The report is correct -- and so, I believe, is the epithet. And after the sleight-of-tongue speech given by the President of the United States at the National Defense University on May 23, I feel I can rest my case. (Caution: my wife insists that I mention at the outset that I've been angry since I listened to the speech.)
And someone at the Post also had the courage that day to insert into a more reportorial article by Karen DeYoung and Greg Miller a hitting-the-nail-right-on-the-head quote from Benjamin Wittes, a senior fellow at Brookings: "To put it crassly, the President sought to rebuke his own administration for taking the positions it has -- but also to make sure that it could continue to do so."
Call me naive for putting the wish before the thought, but two days later my hopes zoomed when I saw that page A5 of the Post was dominated by a long article by Glenn Kessler, the Post's normally soporific "fact checker." After the first seven words of the banner headline -- "Red herrings, dissemblance and misleading statements ..." -- Kessler had me, so to speak.
You will understand my disappointment, then, when I read the rest of the headline: "... from the IRS's Lerner," not from Obama.
And so I read Obama's speech again, initially with the thought of doing Kessler's job for him. But the lies, half-truths and pettifoggery are legion and the task truly Herculean. Besides, many readers will decipher Obama's new "transparency" as transparently self-serving, without any help from me.
Hooray! Obama "Gets It"
Some progressive pundits have noted, correctly, that Obama's speech shows that he does "get it" when it comes to the many constitutional problems with his preferred violent approach to meeting external threats and his infringement on civil rights at home.

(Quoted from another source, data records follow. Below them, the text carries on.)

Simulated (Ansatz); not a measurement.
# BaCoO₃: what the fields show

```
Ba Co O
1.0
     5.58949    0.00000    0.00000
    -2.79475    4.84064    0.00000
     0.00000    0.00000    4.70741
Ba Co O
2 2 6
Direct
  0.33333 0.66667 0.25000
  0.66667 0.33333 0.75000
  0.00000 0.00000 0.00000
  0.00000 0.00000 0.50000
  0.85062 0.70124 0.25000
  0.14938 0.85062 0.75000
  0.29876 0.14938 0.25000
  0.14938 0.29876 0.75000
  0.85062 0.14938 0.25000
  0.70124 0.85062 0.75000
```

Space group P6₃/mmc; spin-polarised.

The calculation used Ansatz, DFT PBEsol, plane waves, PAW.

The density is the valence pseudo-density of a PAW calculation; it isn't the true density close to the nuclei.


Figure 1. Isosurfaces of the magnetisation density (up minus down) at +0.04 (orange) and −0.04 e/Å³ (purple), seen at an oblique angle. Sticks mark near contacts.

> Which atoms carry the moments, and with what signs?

But it seems to me that this now-open sensitivity-to-the-problem is to be applauded ONLY if he also summons the courage to change course. One gets the idea from Obama's words that he may indeed wish to, IF only this, or IF only that. ... Have we not tired of applauding Obama in the subjunctive mood? I certainly have.
He has now been unusually candid about the dilemmas he faces. But lacking is any real sign -- there is just hope -- that he will change character. From his speech we know that he understands he needs to change course in order to discharge his duty to "take care that the laws be faithfully executed."
But I, for one, see little basis for hope that he will go beyond the carefully crafted all-things-to-all-people rhetoric in his speech. In my view, this makes him even more culpable -- an even more transparent flouter of his oath to defend the Constitution.
Ah, but what about the oft-expressed hope that Obama will be freer to act more responsibly in his second term? The four months we have witnessed thus far in his second term bring to mind Samuel Johnson's quip that a second marriage is "the triumph of hope over experience."
We have had four years and four months of experience with Obama. Those of us who care about the Constitution and rule of law now need to be guided by experience and to stop cutting him still more slack.
Presidential Whining
The whiny tone of Obama's speech offended me as much as his faux transparency and disingenuous words. I asked myself, are we supposed to find reassurance that, while our President is a wimp, he is an empathetic one?; that from time to time he experiences a pang or two of conscience when ordering people killed by drone?; that he claims that being responsible for the deaths of innocent civilians will haunt him for as long as he lives? Can we feel his pain?
"I have taken an oath to defend the Constitution of the United States," the President reminded us. "I do not believe it would be constitutional for the government to target and kill any U.S. citizen -- with a drone or a shotgun -- without due process," says he -- the day after the Attorney General admitted that this is precisely what happened to New Mexico-born Muslim cleric Anwar al-Awlaki.